31. How to meet coverage goals?
You need to review the untestable faults to determine why they are not getting covered.
The first thing to do is make sure that all the faults that should not be targeted by this test are dropped and not considered for test coverage.
Then find the logic on your chip with the most untested faults. Pick one of the faults in this area and determine why you can’t generate a test for it. You can use the interactive debugger to do this. You can manually create a test for this fault and as you do this figure out what stops you and the ATPG. The interactive debugger might be able to help you with this using it's analysis features.
32. Once a die is tested, can the pins used for scan testing need not be brought out when the die is packaged as IC? Does this have any big advantage?
No - you don't have to bring them out, but then you can't re-test w/ scan at the package level. Normally, folks don't have dedicated scan in/out pins anyway, they share them with mission-mode pins, so they end up getting bonded out anyway.
33. Why should we force the bidis to Z? Can we not use these ports as scan_in and scan_out of our various scan chains? If we use them, then how should we constrain them in the load_unload procedure? Will forcing these ports to Z affect coverage? Will it mean that we cannot put any value on these lines thereby constraining the tool to choose the other ports only for applying input stimulus?
This is normally done for just the bidis that are scan outputs. By constraining them to 'Z', it tells the tool that the pin is working in output mode, and therefore it can then trace the scan chain properly (the chains are traced from output to input).
While shifting you want to prevent conflicts on the non-scan port bidirect pins and to force the correct direction on any pins that are used as scan ports.
You can force Zs on bidirec pins to prevent conflicts.
You have to add hardware and control signals to force the scan ports in the correct direction while shifting.
You can improve test coverage by adopting the TEI methodoly that LSI logic uses. They have a pin that forces all bidirects to be off with the pin. The test are applied with strobe, wait and clock cycles (for stuck at tests).
The strobe cycle has all of the bidirects in the same direction as specified by the ATPG and the TEI pin is disabled.
The wait cycle applies Z to all the bidirect inputs and turns TEI on so all the bidirects will be in input mode.

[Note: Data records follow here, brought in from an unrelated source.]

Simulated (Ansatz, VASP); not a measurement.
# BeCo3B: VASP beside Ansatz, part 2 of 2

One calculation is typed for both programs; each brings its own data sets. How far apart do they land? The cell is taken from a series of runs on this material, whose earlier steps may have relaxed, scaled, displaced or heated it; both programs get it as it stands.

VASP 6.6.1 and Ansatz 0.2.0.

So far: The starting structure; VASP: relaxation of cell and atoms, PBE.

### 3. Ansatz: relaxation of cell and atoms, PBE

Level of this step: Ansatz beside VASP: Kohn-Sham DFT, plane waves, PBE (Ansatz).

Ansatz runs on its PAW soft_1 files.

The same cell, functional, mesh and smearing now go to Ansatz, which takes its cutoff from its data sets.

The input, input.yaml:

In the clock cycle all bidirects are in input mode and you drive the values that were on the bidir busses from the input pins and you apply the capture clock.
This prevents bidirect conflicts from affecting test coverage, so your coverage is higher and require fewer vectors.
34. Can a C2 violation occur for a set/reset signal? I am getting this violation for a signal that is identified as a set/reset signal by the tool when "analyze control signlas -auto" command was used.
yes, C2 can happen for set/reset signals. For both Mentor and Synopsys tools, at least, set/reset signals are considered clocks. This DRC violation says that there is a defined clock that does not actually do any work in the circuit (maybe it is replaced in scan mode). To fix it may be as simple as taking that clock out of your ATPG scripts.
35. The time at which the scan chain is put in functional mode can vary depending on the test we are carrying. Given this, how can there be a common test mode pin for all the scan chains?
Test mode pins are typically not the same as scan-enable pins. One or more scan-enable pins (signals) are used to toggle between functional mode and scan mode. These are what you seem to be referring to. Typically different scan-enable signals are needed for at-speed testing to handle things like multi-cycle paths and inter-clock domain paths.
Test mode pins are typically used to put the circuit in test mode and are therefore generally global (static) signals. For example, a test mode pin could be used to share pins between their functional use and as scan I/O.
I am assuming that the test mode pin (irrespective of the number of scan chains) is used to control unwieldy circuits during testing.
You need to review the untestable faults to determine why they are not getting covered.
The first thing to do is make sure that all the faults that should not be targeted by this test are dropped and not considered for test coverage.
Then find the logic on your chip with the most untested faults. Pick one of the faults in this area and determine why you can’t generate a test for it. You can use the interactive debugger to do this. You can manually create a test for this fault and as you do this figure out what stops you and the ATPG. The interactive debugger might be able to help you with this using it's analysis features.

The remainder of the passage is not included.